On Monday, I read that during the London Book Fair's Quantum Conference, Hachette U.K. CEO David Shelley said he was "optimistic" about "people's relationship with paper" and the trend of younger generations gravitating back toward paper, along with the resurgence of independent booksellers. "If you look at what consumers are saying they want from us, they're not saying they want interactive e-books," he observed. "What consumers are saying that they want from us are really, really beautiful books."
That's true... and heartening. I'm one of those people described above who have a lasting "relationship with paper." I'd guess you are, too. It is only a slight exaggeration to say: "Books are my life." But I'm also intrigued by other voices out there. No, this isn't a ghost story, though there is a ghost story coming up if you read just a little further.

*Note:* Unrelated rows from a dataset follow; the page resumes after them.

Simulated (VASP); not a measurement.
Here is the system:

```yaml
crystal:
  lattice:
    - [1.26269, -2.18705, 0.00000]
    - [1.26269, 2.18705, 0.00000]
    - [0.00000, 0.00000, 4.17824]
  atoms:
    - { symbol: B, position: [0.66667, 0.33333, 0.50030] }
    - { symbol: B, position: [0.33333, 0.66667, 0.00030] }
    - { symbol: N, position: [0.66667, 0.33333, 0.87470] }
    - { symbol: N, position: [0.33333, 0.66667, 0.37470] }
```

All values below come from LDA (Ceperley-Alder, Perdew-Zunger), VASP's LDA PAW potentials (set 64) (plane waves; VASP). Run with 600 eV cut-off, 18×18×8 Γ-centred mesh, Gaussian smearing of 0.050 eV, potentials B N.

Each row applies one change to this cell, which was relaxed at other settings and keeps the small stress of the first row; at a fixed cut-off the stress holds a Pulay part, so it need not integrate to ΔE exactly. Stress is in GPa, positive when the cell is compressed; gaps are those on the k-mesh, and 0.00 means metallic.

On Tuesday, I read an interview with "applied futurist" Tom Cheesewright, who contends that e-book sales statistics "are completely wrong--they only take account of established publishers, so it's measuring the wrong thing. As I say, technology breeds diversity, and that includes diversity of publishing models as well as diversity of formats." The next question posed to him was about the future of bookshops, and he was optimistic, in a futurist kind of way: "Machines remain really bad at giving us a good discovery experience."
So... that's a consolation.
On Wednesday, I read Kate Pullinger's story "Breathe" on my iPhone. It was produced in association with the Ambient Literature project, which launched in 2016 to "investigate the locational and technological future of the book. The project is focused on the study of emergent forms of literature that make use of novel technologies and social practices in order to create robust and evocative experiences for readers."
"I plan to write a ghost story to be experienced in a bedroom in a city--any bedroom, in any city," Pullinger had noted in the Bookseller when the Ambient Literature project began. And she did just that, later describing "Breathe" as "a literary experience delivered through your smartphone that responds to your presence by internalizing the world around you. Using APIs--application programming interfaces--the story leverages data about you, including place, weather, time, in order to create an experience that is personal and uncanny."
In a recent blog post, Tom Abba wrote: "Ambient Literature has been an extended conversation about storytelling, situation, audience, presence and much much more." During this year's Hay Festival, his group will be running workshops, hosting a panel discussion and making a new piece of work--"Words We Never Wrote"--that will premiere there and "explores the meaning of writing, language, and storytelling. I'm incredibly proud of this piece--it asks questions about linearity and form, art and suggestion that I've been aching to address for years."
Ambient Literature is one of many ways to answer the eternal storytelling prompt: "What if?" As a reader, former bookseller, working member of the book trade, and person "of a certain age," I am as devoted to the traditional book as I've always been. I have never become an e-book guy, but I am intrigued by alternative ways in which stories can be told using technology.
In 2016, the same year Ambient Literature launched, I saw Simon McBurney's stage production The Encounter in New York (It has just opened in London to begin a European tour). You could say that the production is "based on" Petru Popescu's book Amazon Beaming, which chronicles the head-spinning 1969 journey by National Geographic photographer Loren McIntyre into a remote area of Brazil, where he became lost and literally/figuratively blew his mind.
You could say it was about that, but it becomes so much more when filtered through McBurney's imagination. He explains it better than I ever could here, and here, and here. I sat in a sold-out Broadway theater, wearing headphones like everyone else in the audience, and became part of this incredible act of storytelling. Safer than being lost in the Amazon jungle, but mind-blowing nonetheless (trailer).
On Thursday, I read an interview with Gareth Fry, a member of The Encounter's sound design team, who said: "Simon was given the book about 20 years ago and he spent a long time mulling over how to do it. He did some workshops before I came on board and began to think about the story's epic scale, its claustrophobia and its characters. That the audience wear headphones is something that evolved out of that process of trying to find the best way to tell the story." (McBurney's take on storytelling).
That's it, really--"the best way to tell the story." Printed books have always done the job flawlessly for me, and still do every day. But there are stories that can be told in other ways. Kate Pullinger's "Breathe" is one; The Encounter another. While e-books themselves don't interest me, I'm fascinated by the technological exploration of "What if?" Ultimately, I think the best way to tell a story depends upon who the storyteller is.